Trial of Former Prison Official in Albania and Shocking Testimonies of MEK Members

By Mansoureh Galestan, Originally published in, 13th November 2021

The 37th session in the trial of former Iranian prison official Hamid Noury took place in Albania on Friday. It was the third session held in the Balkan country, as part of a trial that is being prosecuted by the Swedish judiciary. The temporary change of venue was requested by prosecutors in order to hear testimony from seven eyewitnesses who reside in Albania in Ashraf 3, established by exiled members of the People’s Mojahedin Organization of Iran (PMOI/MEK). Proceedings are expected to return to Stockholm after next week, and the trial is currently scheduled to conclude in April.

The testimony from residents of Ashraf 3 was deemed important largely because the MEK was the primary target in the massacre of 30,000 political prisoners which Noury took part in in 1988.

The National Council of Resistance of Iran has held a number of conferences in recent months to bring further attention to that crime and to urge the international prosecution of known perpetrators. Presently, Noury is the only person to face prosecution anywhere for his role in the massacre, and that role was allegedly much smaller than that played by higher-profile officials. Chief among these is the Iranian regime’s president Ebrahim Raisi, who was inaugurated in August right around the time the Noury trial began.

Raisi was reportedly one of four officials who sat on the Tehran “death commission” that was tasked with implementing a fatwa regarding the MEK, issued by the regime’s founder and first supreme leader, Ruhollah Khomeini. That religious edict declared members of the country’s leading opposition group to be inherently guilty of “enmity against God” and thus subject to the death penalty. Khomeini’s instructions to the death commission were to “annihilate the enemies of Islam immediately.”

This language has been cited by scholars of human rights and international law in recent NCRI conferences, to support holding Raisi to account for genocide. The charge of genocide was mentioned by MEK members and supporters this week, in comments to the media outside of the Albanian court, and in a separate gathering held at Ashraf 3 to commemorate the victims of the 1988 massacre and share stories among the survivors who are not participating directly in the Noury trial. Meanwhile, those who are participating shared equally broad-ranging accounts of their experiences, some of which noted personal interactions with Raisi as well as with Noury.

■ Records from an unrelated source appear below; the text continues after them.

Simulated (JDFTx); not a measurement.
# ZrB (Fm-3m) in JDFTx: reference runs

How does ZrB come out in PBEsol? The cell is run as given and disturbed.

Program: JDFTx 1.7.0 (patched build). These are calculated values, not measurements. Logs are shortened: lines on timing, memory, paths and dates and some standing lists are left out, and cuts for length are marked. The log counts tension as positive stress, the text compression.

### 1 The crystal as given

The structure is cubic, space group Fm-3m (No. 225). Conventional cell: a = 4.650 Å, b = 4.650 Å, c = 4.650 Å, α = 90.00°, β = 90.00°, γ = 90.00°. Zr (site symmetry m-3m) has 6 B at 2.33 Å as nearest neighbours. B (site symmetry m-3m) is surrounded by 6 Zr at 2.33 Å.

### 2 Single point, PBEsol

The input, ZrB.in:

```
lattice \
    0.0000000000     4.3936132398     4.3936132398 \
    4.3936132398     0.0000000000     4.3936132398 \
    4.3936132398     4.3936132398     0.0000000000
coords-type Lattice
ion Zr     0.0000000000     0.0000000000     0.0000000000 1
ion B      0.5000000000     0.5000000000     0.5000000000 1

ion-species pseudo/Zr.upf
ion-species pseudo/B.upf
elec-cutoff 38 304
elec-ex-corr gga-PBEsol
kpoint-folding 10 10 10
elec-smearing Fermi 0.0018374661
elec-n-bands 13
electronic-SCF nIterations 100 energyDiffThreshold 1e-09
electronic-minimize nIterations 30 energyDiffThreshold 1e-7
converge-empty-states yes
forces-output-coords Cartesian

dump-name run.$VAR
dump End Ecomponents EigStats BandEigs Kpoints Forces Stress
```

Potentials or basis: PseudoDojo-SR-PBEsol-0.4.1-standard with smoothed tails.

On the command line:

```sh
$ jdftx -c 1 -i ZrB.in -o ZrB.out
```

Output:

On Thursday, Majid Saheb Jam recalled seeing Noury at Gohardashst Prison calling up prisoners for execution in groups. On Friday, Asghar Mehdidzadeh offered similar testimony, noting that at one point he spent five consecutive days in the “death corridor” and saw prisoners being taken out in groups of between 10 and 15, approximately 15 times per day. Both men recalled that many detainees were forced to watch their fellows being hanged, and Saheb Jam even recounted having been subjected to a mock execution after becoming one of the very few political prisoners to avoid a capital sentence from the death commission.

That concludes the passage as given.